Evaluation - To this point how effective was this tactic
(lawsuit)? What were its strengths and weaknesses? More evidence is
presented later...see if it changes your mind. How do you decide how
much credit to give to the NAACP and how much to give to the MIA and
Dr. King?
F. Central High, Little Rock - Sept. 1957
- ORGANIZATION - NAACP
- 1. TACTIC - lawsuit
- 2. NAACP attempts to force the national government to enforce
Brown v. Board
- a. chose students to act as a test case in numerous areas
- b. Federal court ordered school to desegregate and it
agreed
- c. 9 students chosen in Little Rock (Blossum Plan)
- 3. Governor Orvil Faubus
- called out the Arkansas National Guard to prevent
integration (270 troops)
- which might cause violence - statewide radio address - self
fulfilling prophesy
- really gearing up for a tough reelection campaign
- 4. A federal judge then ordered them to be allowed into school
- First (9) blacks were met by a mob throwing rocks
- 5. Ike tried to talk Faubus out of the situation - failed
- a. Ike - did as little as possible
- b. still accused of being a military dictator
- 6. Ike countermanded the governor's orders
- 7. Faubus used state and local police
- 8. Ike sent in the 101st airborne division to protect the
students (1000 troops back from Korea)
- 9. They had to stay till the segregationists lost interest at
the end of the year
- 10. Southern leaders accused Ike of stirring up racial hatred
and ignoring States' Rights
- 11. Most people outside the South agreed with Ike
- 12. Sept. 1958 school closed for 2 years when it reopened
there were only 3 blacks
- 13. Today Central High School is mostly black...white flight
- Video - "Crisis at Central High School"

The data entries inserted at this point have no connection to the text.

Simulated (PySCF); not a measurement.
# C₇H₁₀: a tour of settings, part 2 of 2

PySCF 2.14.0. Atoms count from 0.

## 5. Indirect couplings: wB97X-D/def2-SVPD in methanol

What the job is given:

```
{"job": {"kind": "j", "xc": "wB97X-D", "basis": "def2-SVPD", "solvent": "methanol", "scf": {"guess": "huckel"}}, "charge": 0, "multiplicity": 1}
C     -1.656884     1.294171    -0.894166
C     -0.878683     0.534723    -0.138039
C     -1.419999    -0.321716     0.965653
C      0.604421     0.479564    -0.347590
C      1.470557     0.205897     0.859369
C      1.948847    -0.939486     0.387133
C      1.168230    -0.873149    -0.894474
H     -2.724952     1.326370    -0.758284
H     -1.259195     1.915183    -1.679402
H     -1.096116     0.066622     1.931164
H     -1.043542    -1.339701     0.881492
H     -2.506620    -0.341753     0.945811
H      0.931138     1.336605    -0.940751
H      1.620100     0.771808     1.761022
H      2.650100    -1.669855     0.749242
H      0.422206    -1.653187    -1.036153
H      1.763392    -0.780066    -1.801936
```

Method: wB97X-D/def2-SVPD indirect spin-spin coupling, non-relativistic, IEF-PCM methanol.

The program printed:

- 14. In 1987, the Little Rock Nine had a reunion at CHS
- all had gone to college
- all were leading productive lives (teachers to government
officials)
Evaluation - Add this evidence to Brown v. Board -
To this point how effective was this tactic? What were its strengths
and weaknesses? More evidence is presented later...see if it changes
your mind.
- 1. First civil rights act since Reconstruction
- 2. Poll tax still in effect
- 3. Voter registration extremely complicated
- 4. LBJ responsible for pushing it through Congress (D)
Senator Tx.
- 5. Allowed Justice Dept. to take legal action to protect black
right to vote
- including the use of injunctions if interference is proved
- 6. Weakened by amendments
- 7. Created a permanent Civil Rights Commission
- 8. Organization - result of increased interest created by
NAACP and SCLC?
H. Voting Rights Act - 1960
- 1. Allowed Justice Dept. to search county records looking for
patterns of discrimination
- 2. Allowed federal judges to supervise voting registrars to
aid blacks
- send federal marshals
- made interference with voting and school desegregation a
federal crime
- 3. Plugged loopholes in 1957 Act
- 4.Passed after a 125 hr. filibuster (pushed through by LBJ)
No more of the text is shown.